Becoming more godlike or more human
In the story of the film, Quill ultimately chooses to abandon his god given power for the sake of becoming more fully human. It repositions our perception of the story in order to show humanity as presiding over and above the god of its own mythology. And what the film ultimately does in applying these characteristics as human virtues over and against the god like antipathy of Ego, is that it applies that unfortunate dichotomy towards understanding the nature of the God-Human relationship. God becomes bad, humans become good. God is the thing that needs to be destroyed, while power comes in the form of our ability to destroy it. And what this ultimately does is remove the mystery from the mythology it is asking us to embrace when it comes to the stories of the Guardians themselves. It deconstructs the story that it is looking to tell, and then asks us reconstruct it with the human characters at the centre.
What this means for my own faith
Here is the thing. In spite of all of this, this film still had much to teach me about how I tend to see God and faith in my own life, and I think this is a testament to the strength of the film itself. As a Christian, which lends me towards the idea that the Christian story actually informs the mythologies of our world, this idea of the God-Human relationship remains important, vital actually, and very real to my own experience. And what Guardians did for me is it helped to reveal the ways in which I continue to struggle when it comes to understanding who this God is in my own life. It allowed me to admit that sometimes I have a hard time making sense of this God in a world where so much suffering continues to persist. I have a hard time making sense of some of the anger and destruction that I find in scripture, and some of the pictures that have been handed down to me of an angry God, or God “the judge” I also struggle with the idea of forgiveness when, on my best days, I fail to forgive my brothers and sisters. I struggle with being adopted into the family of God, of knowing where I belong in this world, especially when I fail so readily in accepting and embracing others. And then there is the idea of love, maybe my biggest failure overall.
Guardians of the Galaxy 2 helped me to see that it is not only okay to ask these kinds of questions, it is also okay to fail when I try to live out these questions from the context of my own life. It is okay to struggle with who God is. It is okay for God not to always make sense in light of my human experience. And it is okay for me not to be fully god-like as I try to figure all of this out in my own life. I fail, I fall, I don’t get everything right, and this is something good for me to admit.

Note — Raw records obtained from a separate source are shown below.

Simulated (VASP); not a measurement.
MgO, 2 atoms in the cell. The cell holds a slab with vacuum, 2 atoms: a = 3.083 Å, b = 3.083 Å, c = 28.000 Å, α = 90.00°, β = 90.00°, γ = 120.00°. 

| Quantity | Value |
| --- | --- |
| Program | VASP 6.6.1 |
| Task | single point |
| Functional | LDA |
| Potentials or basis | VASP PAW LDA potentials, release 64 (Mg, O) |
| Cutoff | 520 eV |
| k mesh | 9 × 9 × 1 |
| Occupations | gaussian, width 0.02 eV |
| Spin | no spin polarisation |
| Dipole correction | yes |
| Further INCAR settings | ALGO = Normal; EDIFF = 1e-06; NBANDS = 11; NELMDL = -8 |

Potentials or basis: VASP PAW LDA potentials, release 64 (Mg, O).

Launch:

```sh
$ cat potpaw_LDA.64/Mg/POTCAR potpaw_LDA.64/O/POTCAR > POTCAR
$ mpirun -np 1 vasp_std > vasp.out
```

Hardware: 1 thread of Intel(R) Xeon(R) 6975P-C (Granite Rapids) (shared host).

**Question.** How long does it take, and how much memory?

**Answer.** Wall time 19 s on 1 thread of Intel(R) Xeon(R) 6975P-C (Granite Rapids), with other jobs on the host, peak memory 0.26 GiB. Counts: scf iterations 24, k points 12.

In light of this, I also learned about my tendency to create God in my own image, especially in the times when I feel most uncertain. The God that I must tear down in my own life are the gods of my own making, the gods of my own perception. These are the gods of my own pride, and the gods of my own inability to forgive. These are the gods of my pursuit of power and social exploitation and false worship. In this way, the God that Gunn deconstructs in this film is not God Himself, but the idolatry that my own heart creates and pursues.
On the flip side, in Christianity, which is the story I am most familiar with, the virtues of sacrifice, adoption, family, love and forgiveness are the very things that help to bridge this gap between creator and creation and to help me to see the true picture of God more clearly. These are god-given virtues through which I am able to understand my inherent and given value. These are the things we are all called to imitate, not in order to become a god, but rather to allow God to make us more fully human. They are the things that God demonstrates on our behalf, not by living apart from the creation, but by dwelling in it and sharing in its joys and fears and struggles. And by living out these virtues we can come to understand God better. By living out these virtues we can also come to understand ourselves better as God’s creation.
Here is what I know. Faith, God, religion- this is the place where I also find the human virtues represented in this film most readily embodied. God, the big “G” God in my life, has given me a greater vision of love than I otherwise would have. God has encouraged me towards a greater capacity for love than I otherwise would have. In the human story the film looks to tell, these religious virtues become powerful expressions of the human experience in the stories of Quill and the others, as each of them explore universal questions about what it means to be fully human (and for God to be God).
Mythology represents a messy construct, a ready image of the world in which we live. But it is also a hopeful construct, a means of expressing the mystery of this world in ways we otherwise could not. In this same vein, the story of God in the Christian story is also full of this same kind of messiness, primarily because humanity itself is a messy construct, one in which God is in the act of redeeming, not destroying. And what many of the scenes in this film (such as the funeral for Yondu), what God (if you will allow) helps to remind me of, is that in the mess there is also beauty and wonder.
And for those willing to consider, there might even be an even greater truth yet- that when we learn to see God for who He really is, that is when we become able to see the true beauty in the mess. Just as the sacrifice of a true father rings through this film, I find myself compelled to see the fingerprints of a sacrificial God standing above Ego’s self-service. Just as they come to understand a love that comes through responsibility to one another, I am compelled to see a loving God that stands above the distant and cold-hearted action of an ambivalent creator, one who chose to dwell among his creation. Rather than destruction and reorder, I see a God that is in the process of restoring for the sake of His creation.
And perhaps most importantly, (faith, God, religion) has offered me a picture of a God who enters into our human experience, showing me what it means to find healing in my own brokenness. Showing me what it means to be adopted into a family in order to share in my brokenness with others. God continues to show me what it is to live out of the idea that in death to ourselves we find life in something other than ourselves. In service to others we find meaning that reaches higher than our own understanding. And the fact that I can be reminded of all of this through the power of film, for that I am also forever grateful.